Given differential equation is

y"-y'-2y=2e^3x

i.e. $\frac{d²y}{dx²}-\frac{dy}{dx}-2y = 2e^{3x}$

This is a second order linear differential equation.

General solution of it comprises of two parts, complementary function and particular integral.

Complementary function:

Auxiliary equation is m²-m-2=0

=> (m-2)(m+1) = 0

=> m = 2, -1

So complementary function is

$Ae^{-x}+Be^{2x}$ , where A, B are constants

Particular integral:

Particular integral of the given differential equation is

$\frac{1}{D²-D-2}(2e^{3x})$

= $e^{3x}\frac{1}{(D+3)²-(D+3)-2}(2)$ [since $\frac{1}{f(D)}ke^{ax} = e^{ax}\frac{1}{f(D+a)}k$ ]

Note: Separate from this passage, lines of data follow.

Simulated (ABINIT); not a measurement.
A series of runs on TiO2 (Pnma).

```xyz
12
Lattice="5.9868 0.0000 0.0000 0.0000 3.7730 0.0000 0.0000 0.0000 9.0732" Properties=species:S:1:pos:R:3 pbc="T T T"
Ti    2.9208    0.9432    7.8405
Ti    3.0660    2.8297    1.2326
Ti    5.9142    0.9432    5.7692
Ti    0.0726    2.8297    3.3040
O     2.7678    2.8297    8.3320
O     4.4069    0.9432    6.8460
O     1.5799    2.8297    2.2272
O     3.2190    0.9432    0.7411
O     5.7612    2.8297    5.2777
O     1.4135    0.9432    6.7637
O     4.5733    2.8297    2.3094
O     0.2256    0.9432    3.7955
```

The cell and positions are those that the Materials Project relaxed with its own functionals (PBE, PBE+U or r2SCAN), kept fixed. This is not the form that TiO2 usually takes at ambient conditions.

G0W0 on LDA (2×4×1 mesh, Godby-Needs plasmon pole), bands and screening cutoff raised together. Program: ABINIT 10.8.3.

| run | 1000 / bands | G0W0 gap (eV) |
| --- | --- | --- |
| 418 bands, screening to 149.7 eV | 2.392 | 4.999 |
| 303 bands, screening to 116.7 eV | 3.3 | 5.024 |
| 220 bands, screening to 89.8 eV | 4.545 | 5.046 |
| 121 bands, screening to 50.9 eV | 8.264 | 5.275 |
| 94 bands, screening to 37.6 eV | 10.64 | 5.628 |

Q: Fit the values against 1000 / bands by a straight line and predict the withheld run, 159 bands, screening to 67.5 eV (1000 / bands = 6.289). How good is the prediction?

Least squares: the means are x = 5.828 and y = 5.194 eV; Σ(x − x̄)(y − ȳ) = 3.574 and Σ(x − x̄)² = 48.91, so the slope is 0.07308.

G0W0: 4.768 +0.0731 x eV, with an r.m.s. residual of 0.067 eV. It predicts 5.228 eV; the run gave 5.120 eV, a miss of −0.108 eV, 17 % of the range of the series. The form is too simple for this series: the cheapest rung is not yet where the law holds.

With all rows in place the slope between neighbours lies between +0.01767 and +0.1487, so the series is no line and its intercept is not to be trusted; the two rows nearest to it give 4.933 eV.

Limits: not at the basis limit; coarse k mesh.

= $2e^{3x}\frac{1}{D²+5D+4}(1)$

= $\frac{2e^{3x}}{4}\frac{1}{1+\frac{D²+5D}{4}}(1)$

= $\frac{e^{3x}}{2}[1+\frac{D²+5D}{4}]^{-1}(1)$

= $\frac{e^{3x}}{2}[1-\frac{D²+5D}{4}+(\frac{D²+5D}{4})^{2}-...∞](1)$

= $\frac{e^{3x}}{2}$ , Since Dⁿ(1) = 0 for every natural number n.

So the general solution is

y = $Ae^{-x}+Be^{2x}$ + $\frac{e^{3x}}{2}$ , where A, B are arbitrary constants.